Master's Thesis

On this page you can download the master's thesis I wrote for my Master of Science in Computer Engineering degree. I wrote the thesis while working on the SUSWOOD project at Åbo Akademi University. In the project we designed and implemented a forest simulator, and my thesis discusses the new features I implemented in the simulator.

The thesis contains a 5-page summary in Swedish.

Title: Implementing Computational Statistical Methods in a Scalable Individual-Tree Simulator
Author: Kristoffer Paro
Date: April 2010
Download: PDF (1.2MB)


This thesis describes a set of computational statistical methods that were implemented in the scalable individual-tree forest simulator SPATE-HPC. Firstly, an overview of the simulator is provided. The thesis then describes the underlying theories behind the computational statistical methods and presents the corresponding program implementations. The implemented methods consist of an efficient, parallel method of computing spatially correlated random numbers, a method of transforming tree characteristics to adhere to an arbitrary distribution, a method of estimating tree trunk volumes and wood material yields, and a method of simulating low and selective thinning using Weibull distribution curves.

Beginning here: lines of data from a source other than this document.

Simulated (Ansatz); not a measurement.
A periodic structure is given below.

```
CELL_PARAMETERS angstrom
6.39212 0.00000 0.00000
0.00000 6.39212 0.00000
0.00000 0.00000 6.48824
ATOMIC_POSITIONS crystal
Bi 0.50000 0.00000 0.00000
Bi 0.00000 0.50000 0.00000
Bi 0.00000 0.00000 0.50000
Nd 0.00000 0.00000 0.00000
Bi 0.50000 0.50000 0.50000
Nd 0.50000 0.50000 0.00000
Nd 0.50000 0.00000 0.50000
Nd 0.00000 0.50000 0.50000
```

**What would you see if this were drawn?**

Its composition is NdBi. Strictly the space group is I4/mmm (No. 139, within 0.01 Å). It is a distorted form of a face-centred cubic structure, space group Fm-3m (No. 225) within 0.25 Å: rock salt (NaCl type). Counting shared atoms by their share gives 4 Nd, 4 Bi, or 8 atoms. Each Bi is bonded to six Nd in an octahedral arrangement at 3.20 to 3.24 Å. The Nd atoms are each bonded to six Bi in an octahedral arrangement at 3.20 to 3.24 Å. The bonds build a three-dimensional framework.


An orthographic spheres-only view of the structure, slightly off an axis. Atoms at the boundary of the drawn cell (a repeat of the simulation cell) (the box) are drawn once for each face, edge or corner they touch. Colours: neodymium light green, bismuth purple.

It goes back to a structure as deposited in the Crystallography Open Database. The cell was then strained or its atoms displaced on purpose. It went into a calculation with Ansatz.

The numerical accuracy and the performance of the implementation for correlated random numbers were tested with extensive series of simulations. Furthermore, a separate case study on the functionality and synergy of the other implemented methods was conducted. The case study imitated a real-world scenario by simulating two different harvest schemes applied to the same forest area.

The methods were successfully implemented according to specified requirements. The implementation of correlated random numbers produced output of high accuracy in an efficient and scalable way. The case study showed that the other implemented methods behave as intended and deliver usable results.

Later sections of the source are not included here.